What is the difference between a product manager and a project manager?

The main difference lies in focus and responsibility. A product manager owns the why, what, and for whom – they define the product vision, prioritize features, and align it with user and business goals. A project manager focuses on the how and when – manages the timeline, resources, and delivery of tasks to complete a project efficiently.

Can one person be both a product manager and a project manager?

In smaller teams or startups, it's common for one person to wear both hats. However, these roles require different skill sets and mindsets. Long-term, separating them helps maintain clear accountability and prevents strategic decisions from being overrun by delivery logistics.

Who earns more: a product manager or a project manager?

Salaries vary by region, industry, and experience level. Generally, product managers tend to earn more due to their strategic influence and impact on business outcomes. According to Glassdoor, the average product manager salary is higher than that of a project manager.

Do product managers and project managers work together?

Yes. Product managers and project managers often collaborate closely. The product manager defines what should be built and why, while the project manager ensures it gets built on time and within scope. Their partnership helps teams stay aligned from vision to execution.

What tools do product managers and project managers use?
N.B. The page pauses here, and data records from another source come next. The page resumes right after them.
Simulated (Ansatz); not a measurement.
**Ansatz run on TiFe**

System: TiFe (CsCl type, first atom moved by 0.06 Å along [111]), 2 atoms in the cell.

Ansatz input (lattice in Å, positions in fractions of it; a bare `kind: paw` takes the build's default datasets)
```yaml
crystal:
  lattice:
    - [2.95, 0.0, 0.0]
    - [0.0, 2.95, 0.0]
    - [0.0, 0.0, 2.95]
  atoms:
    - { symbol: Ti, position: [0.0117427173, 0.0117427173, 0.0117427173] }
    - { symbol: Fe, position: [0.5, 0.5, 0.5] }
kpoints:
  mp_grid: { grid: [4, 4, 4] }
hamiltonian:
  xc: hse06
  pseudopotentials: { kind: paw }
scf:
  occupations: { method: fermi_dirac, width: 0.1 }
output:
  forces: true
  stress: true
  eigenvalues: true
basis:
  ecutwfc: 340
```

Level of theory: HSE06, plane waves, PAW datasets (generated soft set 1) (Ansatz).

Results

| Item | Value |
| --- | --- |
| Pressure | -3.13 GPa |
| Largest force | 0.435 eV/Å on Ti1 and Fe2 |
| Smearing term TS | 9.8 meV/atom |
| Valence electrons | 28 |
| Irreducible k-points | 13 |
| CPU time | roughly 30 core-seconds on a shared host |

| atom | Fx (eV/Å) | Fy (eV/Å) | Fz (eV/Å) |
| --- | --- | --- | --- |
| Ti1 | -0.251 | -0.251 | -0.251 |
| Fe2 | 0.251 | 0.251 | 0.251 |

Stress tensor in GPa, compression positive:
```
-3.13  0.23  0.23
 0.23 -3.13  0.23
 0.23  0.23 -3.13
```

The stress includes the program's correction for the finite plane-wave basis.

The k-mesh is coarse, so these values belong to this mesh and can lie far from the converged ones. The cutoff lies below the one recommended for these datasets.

Product managers often use tools like Jira, Productboard, Aha!, or Figma for roadmap planning and user research. Project managers use tools like Asana, Trello, Smartsheet, or MS Project to plan timelines, track tasks, and manage resources.

Which career path is right for me: product manager or project manager?

If you enjoy shaping vision, solving user problems, and influencing product strategy, product management might be a better fit. If you thrive on structure, coordination, and delivering outcomes on time and within budget, project management could be your path.